The study investigates the relationship between entrepreneurship and culture. The study indicates that to realize both the social impact and economic impact of entrepreneurship, communities have to implement the strategies of nurturing and cultivating entrepreneurs. Culture consists of various dimensions that influence entrepreneurship. This dimension includes the power distance, collectivism, uncertainty avoidance, human orientation, and assertiveness. Each dimension has a significant influence on the level and the mode of entrepreneurial activity in the community.

Besides, entrepreneurship is a systematic phenomenon that needs individuals who are willing to take challenges and risks and succeed in their ventures. Culture is an informal institutional setting that has a significant influence on entrepreneurship (a formal institutional setting). Culture can have a diverse effect on the entrepreneurial decision during decision-making processes.

 

 

 

 

 

 

 

 

 

 

Introduction

Although studies that are related to different rates of entrepreneurial activity are largely based on the economic and psychological theories, Castillo, Batista, and Zúñiga (2017) show that there exists a wide recognition that culture and in the entrepreneurial interpretation can provide variable insights related to decision processes in a business. The relationship of entrepreneurship has possible ramifications in different business levels.

Huggins and Thompson (2016) indicate that culture legitimizes personal characteristics which are correlated with entrepreneurial activities that lead to economic development in a county and the society at large. As entrepreneurship is related to formal institutions, culture is related to informal institutions and can conflict with the constraints and the incentives from the formal institutions leading to unintended ramifications. In the business world, there exists conflict and informal establishments related to culture. These establishments play a crucial role in the behavior and decision determination of the entrepreneur.

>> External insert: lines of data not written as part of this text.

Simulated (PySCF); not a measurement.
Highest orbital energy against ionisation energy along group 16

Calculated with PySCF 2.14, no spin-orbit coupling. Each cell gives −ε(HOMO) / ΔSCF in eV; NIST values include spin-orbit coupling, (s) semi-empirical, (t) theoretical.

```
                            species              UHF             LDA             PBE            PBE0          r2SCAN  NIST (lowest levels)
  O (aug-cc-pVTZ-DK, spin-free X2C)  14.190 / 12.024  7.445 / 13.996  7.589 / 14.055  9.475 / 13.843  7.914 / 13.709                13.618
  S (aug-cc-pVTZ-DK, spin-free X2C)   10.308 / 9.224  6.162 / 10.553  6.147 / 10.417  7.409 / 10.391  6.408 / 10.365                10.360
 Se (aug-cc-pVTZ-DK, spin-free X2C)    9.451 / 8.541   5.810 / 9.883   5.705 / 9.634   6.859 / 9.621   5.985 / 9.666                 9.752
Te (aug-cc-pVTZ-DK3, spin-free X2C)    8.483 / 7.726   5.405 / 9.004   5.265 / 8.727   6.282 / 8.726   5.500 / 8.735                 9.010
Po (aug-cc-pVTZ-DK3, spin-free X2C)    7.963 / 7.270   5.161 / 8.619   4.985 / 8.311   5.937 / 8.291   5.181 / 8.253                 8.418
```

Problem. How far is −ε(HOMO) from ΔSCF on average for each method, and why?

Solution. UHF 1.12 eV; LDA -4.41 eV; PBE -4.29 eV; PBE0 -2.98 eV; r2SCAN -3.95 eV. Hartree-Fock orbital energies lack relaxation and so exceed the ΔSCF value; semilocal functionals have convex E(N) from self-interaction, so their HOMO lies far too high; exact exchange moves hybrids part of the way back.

Secondly, the moral approval approach and the legitimation that relate to the culture make entrepreneurial activities better rewarded and more acceptable. Owing to this reason, Adekiya and Ibrahim (2016) show that more marginal individuals can therefore now be entrepreneurs. The third perspective according to Collins et al., (2017) concerns push-theory. In this view, non-entrepreneurs and entrepreneurs have different beliefs and values. Entrepreneurs will be forced out of the labor force to introduce their business as the gap widens between two groups. Investigations comparing the two groups across cultures have found that there is a difference between the two groups in between the prevailing culture. However, Cacciotti and Hayton (2017) show that culture does not seem to play a major role in the extent to which the two groups differ, and therefore it may play a role in the determination of the number of the potential players within a given population.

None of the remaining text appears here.